I am reading the UNIX Time Sharing paper by Ritchie and Thompson. There is a section (Implementation of a shell) that I do not understand.
What I get from it is that the shell is a process that keeps reading for new commands. Once it has received one it spawns a new process (using fork()) and that new process calls execute. So far so good. However, it also states that if an argument with > or < is given, then the offspring changes the standard file descriptors (0,1) to refer to the named file, by closing the necessary file (0 or 1) and opening the new file instead. Since both processes will share the file descriptor table, this should work.

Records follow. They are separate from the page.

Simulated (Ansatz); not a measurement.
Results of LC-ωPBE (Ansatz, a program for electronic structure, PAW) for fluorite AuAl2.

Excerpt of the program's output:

However, this is what I don't understand: Once the son has closed a file and opened the new file (for example a command executed by the shell), how will the shell reopen the file descriptor for the input,output files that it previously had? It says here that "the shell need not know the actual names of the files (...) because it need never reopen them". However, why should it not need to reopen them if it closed them before executing the child and needs to keep accessing those files to continue running commands?
After fork() there are two processes, each with separate descriptor table. So if one copy closes some of the descriptors, the other one is unaffected. It doesn't need to reopen them, because they have never been closed from its perspective.
Note also the difference between file descriptors ie I/O channel nums (0=stdin, 1=sdtout, 2=stderr) and actual filenames.
0,1,2 are default setup for each shell as it starts, but you can use higher nums to open other streams/files at the same time, iirc at least as high as 9.
This is a good page: http://www.tldp.org/LDP/abs/html/io-redirection.html
My apologies if you already knew this stuff, but might be handy for others.